JURISDICTION : SUPREME COURT OF WESTERN AUSTRALIA
- IN CIVIL
- Objector
AND
EXECUTIVE DIRECTOR, FISHERIES WA
Respondent
BELLOTTIE AQUACULTURE GROUP ABORIGINAL CORPORATION
Intervener
Catchwords:
Fish and fisheries - Application to vary aquaculture licence - Effect of renewal of licence - Objection - Construction of Fisheries Resource Management Act - Authority of Executive Director - Jurisdiction of tribunal created by statute - Questions of law - Delegation by Executive Director
Legislation:
Fish Resources Management Act 1994 (WA)
Public Sector Management Act 1994 (WA)
(Page 2)
Result:
Questions in case stated answered
Representation:
Counsel:
Objector : Mr G I Macnish & Mr L Panotides
Respondent : Mr R L Hooker & Ms A Ciffolilli
Intervener : Mr M E Frichot
Solicitors:
Objector : Cocks Macnish
Respondent : Anna Ciffolilli
Intervener : Kott Gunning
Case(s) referred to in judgment(s):
Collector of Customs (NSW) v Brian Lawlor Automotive Pty Ltd (1979) 24 ALR 307
O'Reilly v Commissioner of State Bank of Victoria (1983) 153 CLR 1
Re Adams (1976) 12 ALR 239
Case(s) also cited:
Abalos v Australian Postal Commission (1990) 171 CLR 167
Abebe v Commonwealth of Australia (1999) 162 ALR 1
Adams & Anor v Executive Director, Fisheries WA [2000] WASC 34
Anisminic Ltd v Foreign Compensation Commission [1969] 2 AC 147
Bernard v Collard (1988) 6 MVR 292
Bulk Chartering & Consultants Australia Pty Ltd v T & T Metal Trading Pty Ltd (1993) 114 ALR 189
Carltona v Commissioner of Works [1943] 2 All ER 560
Council of Civil Service Unions v Minister for the Civil Service [1985] AC 374
Devries v Australian National Railways Commission (1993) 177 CLR 472
Jenkins v Huntsinger 125 P 2d 327
Kelly v Watson (1985) 64 ALR 113
Lighthouse Philatelics Pty Ltd v Commissioner of Taxation (1991) 32 FCR 148
(Page 3)
LS v Director-General of FACS (1989) 18 NSWLR 481
Manna; ex parte Director-General of Social Services (1979) 2 ALD 86
Mercantile Credits Ltd v Commissioner of Taxation (Cth) (1970) 123 CLR 476
Parramatta City Council v Palmyra Freehold Pty Ltd [1974] 2 NSWLR 83
R v Adams; ex parte Barbeler (1981) 46 LGRA 227
R v Hall University Visitor; ex parte Page [1993] AC 682
R v Hickman; ex parte Fox and Clinton (1945) 70 CLR 598
R v Joske & Ors; ex parte Shop Distributive and Allied Employees Association & Ors (1976) 10 ALR 385
R v Marshall; ex parte Baranor Nominees Pty Ltd [1986] VR 19
Re Bennett and Repatriation Commission (1994) 36 ALD 387
Re Cilli (1970) ALR 813
Re Judiciary and Navigation Acts (1921) 29 CLR 257
Re Nicoletta Ciffolilli; ex parte Peter Phillip Rogers, Executive Director of Fisheries Department of Western Australia [1999] WASCA 205
Re Reference Under Obudsman Act, section 11 ex parte Director-General of Social Services (1979) 2 ALD 86
Re Western Australian Greyhound Racing Association (Cannington Raceway) (No 1) (1991)
8 SR 232
State Rail Authority of NSW v Earthline Constructions Pty Ltd (1999) 160 ALR 588
The King v Hickman & Ors (1945) 70 CLR 598
Watson v Miles [1953] NZLR 958
(Page 4)
1 WHEELER J: Pursuant to s 155 of the Fish Resources Management Act 1994 (" the FRMA") a number of questions of law have been stated for the opinion of the court. They arose in the following way.

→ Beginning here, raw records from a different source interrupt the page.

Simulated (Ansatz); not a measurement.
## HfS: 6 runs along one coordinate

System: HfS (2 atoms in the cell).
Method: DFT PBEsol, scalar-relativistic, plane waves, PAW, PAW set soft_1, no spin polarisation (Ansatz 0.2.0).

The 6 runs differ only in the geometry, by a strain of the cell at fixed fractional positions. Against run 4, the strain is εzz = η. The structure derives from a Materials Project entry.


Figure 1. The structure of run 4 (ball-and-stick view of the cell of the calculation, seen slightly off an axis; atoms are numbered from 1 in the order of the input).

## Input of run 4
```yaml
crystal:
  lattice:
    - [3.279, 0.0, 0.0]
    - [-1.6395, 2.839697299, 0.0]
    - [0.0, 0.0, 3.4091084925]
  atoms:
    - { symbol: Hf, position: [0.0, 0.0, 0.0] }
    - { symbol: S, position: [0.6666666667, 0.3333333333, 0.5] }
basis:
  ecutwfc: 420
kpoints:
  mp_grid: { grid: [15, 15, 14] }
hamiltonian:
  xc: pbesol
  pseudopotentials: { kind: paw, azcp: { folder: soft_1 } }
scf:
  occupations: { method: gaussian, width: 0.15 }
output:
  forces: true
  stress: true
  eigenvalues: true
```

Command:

2 The objector holds an aquaculture licence pursuant to s 92 of the FRMA. The intervener also holds an aquaculture licence pursuant to s 92 of that Act. Pursuant to s 142 of the FRMA, the intervener lodged an application dated 12 August 1997 to vary its licence, so as to "include the culture of Pinctada margaritifera (black lip pearl oysters)" ("the application to vary").
3 On 12 June 1998, Mr Andrew Cribb, an officer of the Fisheries Department, considered the application and made a "proposed decision" approving it subject to certain conditions ("the proposal").
4 The proposal was advertised in "The West Australian" newspaper on 17 June 1998 pursuant to s 148(1)(d) of the FRMA. The objector lodged a notice of objection within the 21-day time period specified by s 149 of the FRMA. The grounds specified in the notice then lodged were that: the proposed site of the pearl farm was inappropriate because of its proximity to the objector's farm and likely adverse effects upon the objector; the intervener had not used the site since an aquaculture licence was granted in respect of it in about 1994 and the intervener's licence should therefore have been terminated; alternatively, that because of the lack of use of the intervener's licence it should have been rescinded or not renewed; and in determining the application the Executive Director should have used what is known as the "precautionary" approach.
5 Pursuant to s 149(4) of the FRMA, the Executive Director referred the objection to the Minister for Fisheries and pursuant to s 152 a tribunal was established by the Minister by notice dated 7 September 1998. The notice establishing the tribunal recited that it was established "for the purpose of hearing and determining the objection to a proposed decision by the Executive Director to vary aquaculture licence No 1361".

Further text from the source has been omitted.